Thanks to this stipulated conditions, people who would have disrupted the peace of the state have been denied citizenship. Prominent cases include Robert Soblen, an American Communist who was a spy for the Soviet Union and escaped to Israel to avoid imprisonment, Victor Vancier, American Kahanist convicted of his participation in series of bombings. Meyer Lansky, an American mobster who was given citizenship but later expelled.

Though a person has been granted citizenship, it doesn’t stop the extradition to another country under an extradition treaty with the other country.


Followers of Messianic Judaism

It was ruled by the Supreme Court of Israel in 1989 that the Messianic Judaism is another religion and that members of this religion are not inclusive under the Law of Return.

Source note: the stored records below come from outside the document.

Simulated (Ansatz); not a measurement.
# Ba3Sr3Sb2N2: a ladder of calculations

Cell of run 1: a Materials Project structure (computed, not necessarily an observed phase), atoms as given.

On April 16, 2008, the Supreme Court ruled in a case brought by people whose fathers and grandfathers had been Jews but their applications for citizenship were rejected on the basis of their being Messianic Jews. The applicants argued that they were never Jews, going by the Halakha, so they were not excluded by the conversion clause. They also made the point of their immigration as non-Jews who had Jewish relatives but not Jews themselves. The argument was seen as relevant and the government processed their citizenship. Going by the law, Messianic Jews meet the criteria, so long as they have Jewish ancestry.

Claims of Discrimination In Relation To Palestinian Refugees

Advocators for Palestinian refugees and Palestinians pinpoint the double standard in the Law of Return and make comparisons with the Palestinian right of return, the critics find the law in contrast against the denial of the right of return, offensive, institutionalized ethnic discrimination.

The UN Economic and Social Commission for Western Asia(ESCWA) were against the Law of Return which granted citizenship to Jews all over the world not minding their origin or nationality and regardless of their links to Israel-Palestine, but not granting the same rights to Palestinians, even those who have ancestral homes in Palestine. This is as a result of ‘demographic engineering’ which is meant to keep Israel’s status as a Jewish state. This report was later retracted after a controversy.

Same Sex Relationship

For the first time on June 10th 2011, a gay couple sought to be citizens in Israel under the Law of Return, one of them was a Jew and the other was a catholic. The citizenship was granted to the Jew and wasn’t granted the husband. The decision to grant citizenship was deliberated upon despite being stated that the spouse of the Jew could be granted citizenship. The citizenship was granted the husband of the Jew on August 10 2011, by the minister of interior, as specified by the Law of Return.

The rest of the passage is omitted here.